Let $d\in\mathbb N$, $k_i\in\{1,\ldots,d\}$, $M_i$ be a $k_i$-dimensional embedded $C^1$-submanifold of $\mathbb R^d$ with boundary and $f_i:M_i\to\mathbb R$.
Assume $M_1\subseteq M_2$ and $f_1=\left.f_2\right|_{M_1}$. I've read that if $f_2$ is $C^1$-differentiable, then $f_1$ is $C^1$-differentiable and $${\rm D}f_1(x_1)=\left.{\rm D}f_2(x_1)\right|_{T_{x_1}\:M_1}\;\;\;\text{for all }x_1\in M_1\tag1.$$
I wondered how trivial this claim actually is. Am I missing something or doesn't $M_1\subseteq M_2$ immediately yield $$T_{x_1}\:M_1=T_{x_1}\:M_2\tag2$$ for all $x_1\in M_1$? What's confusing me is that if $(2)$ is actually true, the restriction on the right-hand side of $(1)$ is not actually a restriction (since by the very definition of the pushforward ${\rm D}f_2(x_1)$ of $f_2$ at $x_1$ this is a map defined on T_{x_1}:M_2$).

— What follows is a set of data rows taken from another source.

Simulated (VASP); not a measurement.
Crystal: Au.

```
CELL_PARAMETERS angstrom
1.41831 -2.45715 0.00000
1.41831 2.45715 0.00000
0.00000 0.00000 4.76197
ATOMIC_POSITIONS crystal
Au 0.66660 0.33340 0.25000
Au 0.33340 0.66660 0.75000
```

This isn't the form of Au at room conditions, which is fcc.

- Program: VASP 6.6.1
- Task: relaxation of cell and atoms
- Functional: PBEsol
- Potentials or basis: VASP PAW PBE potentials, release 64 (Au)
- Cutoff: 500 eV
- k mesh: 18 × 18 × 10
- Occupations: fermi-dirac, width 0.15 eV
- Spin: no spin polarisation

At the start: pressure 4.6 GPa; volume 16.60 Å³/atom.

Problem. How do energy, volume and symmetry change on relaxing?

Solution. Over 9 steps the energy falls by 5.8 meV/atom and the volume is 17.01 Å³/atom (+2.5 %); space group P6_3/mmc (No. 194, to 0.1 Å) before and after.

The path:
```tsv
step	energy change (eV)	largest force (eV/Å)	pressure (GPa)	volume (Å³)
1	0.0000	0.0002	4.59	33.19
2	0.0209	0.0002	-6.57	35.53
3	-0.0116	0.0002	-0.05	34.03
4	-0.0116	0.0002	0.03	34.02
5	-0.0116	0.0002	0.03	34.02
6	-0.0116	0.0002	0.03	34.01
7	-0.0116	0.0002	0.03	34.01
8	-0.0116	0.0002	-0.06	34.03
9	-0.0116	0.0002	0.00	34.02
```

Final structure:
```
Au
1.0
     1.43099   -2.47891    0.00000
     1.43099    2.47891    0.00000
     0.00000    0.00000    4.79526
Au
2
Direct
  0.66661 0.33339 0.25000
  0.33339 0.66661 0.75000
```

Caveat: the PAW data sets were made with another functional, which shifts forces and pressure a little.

BTW, unless $M_1=\emptyset$, am I missing something or doesn't $M_1\subseteq M_2$ necessarily imply that we need to have $k_1=k_2$?
Throughout, let $i:M_1\to M_2$ be the inclusion map.
By definition, $f_1=f_2|_{M_1}=f_2\circ i$. Thus, if $i$ is differentiable, then we just have $Df_1(x_1)=Df_2(i(x_1))\circ Di(x_1)=Df_2|_{T_{x_1}M_1}$ by the chain rule. Since we assume $M_1$ and $M_2$ are embedded $C^1$-submanifolds, the fact that the embedding $i$ is differentiable is all but tautological.
As for $M_1\subseteq M_2$ implying $T_{x_1}M_1=T_{x_1}M_2$? No.
Try, for example, $M_2=S^2$ under the standard embedding in $\mathbb{R}^3$ and $M_1=S^1$ as a great circle in $S^2$. The 1-dimensional tangent space to $M_1$ is, then, clearly not equal to the 2-dimensional tangent space to $M_2$. What is true is that $T_{x_1}M_1=Di(x_1)(T_{x_1}M_1)\subseteq T_{x_1}M_2$.